Army Sgt. Bowe Bergdahl arrives for a pretrial hearing in his court martial at Fort Bragg, N.C., in January. (Ted Richardson/Associated Press)

When Mark Boal spent 25 hours interviewing accused U.S. Army deserter Bowe Bergdahl, he didn’t plan on those hours of recorded interviews becoming part of a hugely popular podcast. He was just reporting, as he had many times before — whether for his magazine articles or his filmmaking.

But in collaboration with the producers of “Serial,” he and journalist Sarah Koenig teamed up. As a result, the story of the Army sergeant, who left his Afghanistan base in 2009 and was held captive by the Taliban for five years, became the basis of Season 2 of the spinoff of public radio’s “This American Life.”

Nor did Boal plan on his interviews becoming part of the prosecution’s case in Bergdahl’s court-martial at Fort Bragg in North Carolina next February.

That’s what a military prosecutor has in mind, according to court papers. The former soldier faces life in prison if he is found guilty of the charges of desertion and misbehavior before the enemy. Bergdahl was freed in 2014 in exchange for five Taliban fighters being held at Guantanamo Bay.

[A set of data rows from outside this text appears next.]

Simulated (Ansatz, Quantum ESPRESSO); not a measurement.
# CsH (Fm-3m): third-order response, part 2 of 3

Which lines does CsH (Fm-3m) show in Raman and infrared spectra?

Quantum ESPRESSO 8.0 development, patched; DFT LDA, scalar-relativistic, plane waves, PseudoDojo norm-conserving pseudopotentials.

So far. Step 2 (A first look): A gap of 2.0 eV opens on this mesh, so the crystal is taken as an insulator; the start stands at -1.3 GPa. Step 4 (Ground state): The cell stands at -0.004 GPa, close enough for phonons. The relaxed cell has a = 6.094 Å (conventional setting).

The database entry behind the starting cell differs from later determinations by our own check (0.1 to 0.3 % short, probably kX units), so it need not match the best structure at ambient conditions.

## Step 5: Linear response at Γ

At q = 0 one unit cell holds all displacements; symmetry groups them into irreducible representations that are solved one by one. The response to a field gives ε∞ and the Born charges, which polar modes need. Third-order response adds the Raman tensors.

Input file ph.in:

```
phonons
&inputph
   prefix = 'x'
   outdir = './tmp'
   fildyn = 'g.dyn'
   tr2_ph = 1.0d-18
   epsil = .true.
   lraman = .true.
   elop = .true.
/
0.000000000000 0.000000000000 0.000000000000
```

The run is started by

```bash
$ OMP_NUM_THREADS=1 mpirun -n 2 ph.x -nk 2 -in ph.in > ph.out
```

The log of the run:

Boal is trying to prevent the subpoena by asking a civilian federal court in Los Angeles to intervene on First Amendment grounds. After all, unaired recordings are not unlike a reporter’s notes, which news organizations have long objected to being used in court. The prosecutor, Army Maj. Justin Oshana, in a court filing, called Boal’s interviews “relevant and necessary” to the case; he said he shared a draft subpoena with Boal’s attorney. (The Justice Department, which is objecting to Boal’s request and backing the military prosecutor, would not comment for this column.)

The good news for journalists and citizens is that Boal has his own army behind him: a long list of news organizations, including National Public Radio, the Associated Press, The Washington Post, Fox and the other major network news companies.

“This is a dream team of media — from across the political spectrum,” Boal said when the friend-of-the-court brief was filed late last month. Boal’s films include “The Hurt Locker” (for which he won the screenwriting Oscar) and “Zero Dark Thirty” (which he also wrote).

It wasn’t hard to find supporters, according to Katie Townsend, the litigation director for the Reporters Committee for Freedom of the Press, who wrote the brief.

“People were eager to jump to Boal’s aid,” Townsend told me. The reason is clear: News organizations don’t want their newsgathering efforts to be drawn into legal battles. And in a new era, in which a podcast can be every bit as much of a news outlet as a TV broadcast, it’s important to make sure that the newer breed of journalists gets the same protection as more traditional media.

The news organizations fear the effect on other journalists if Boal’s material is successfully brought into the case.

This should all sound familiar for those aware of New York Times reporter James Risen’s fight against testifying in a government leak prosecution in the past few years. For a time, it looked as though Risen’s fierce resistance to giving up his confidential source would land him in jail.

After many years of Risen’s battling the Justice Department, then-Attorney General Eric H. Holder Jr. said clearly that newsgathering needs to be protected and that no journalist should face jail for doing his or her job. President Obama has echoed that, as has Attorney General Loretta E. Lynch.

If courts — military or civilian — are able to subpoena reporters’ testimony and materials, and use them to prosecute crimes, interview subjects (also known as sources) will be much less likely to agree to speak.

“Journalists conducting newsgathering need protection from being dragged into prosecutions,” said Michael Oreskes, the news chief at NPR. The real protection isn’t for journalists themselves, he said, but for the public and its right to know what journalists turn up.

After all, according to Boal’s lawyer, Jean-Paul Jassy, the prosecution already has more than 300 pages of sworn testimony from Bergdahl himself and 1.5 million pages of material from 28 different agencies.

Oreskes termed the military prosecutor’s plans “just a fishing expedition.” And it would be a harmful one.

After his “dream team” of supporters came together last month, Boal asked a rhetorical question: “When was the last time Fox and NPR agreed on an issue?” That they have done so is a clear signal that the stakes are high, not only for journalists but also for those they are intended to represent: U.S. citizens.

Whatever happens to Bergdahl at Fort Bragg, the recorded interviews shouldn’t be part of the equation. The incremental value they might add to the prosecution’s case wouldn’t come close to being worth the eventual cost to newsgathering and to the public’s right to know.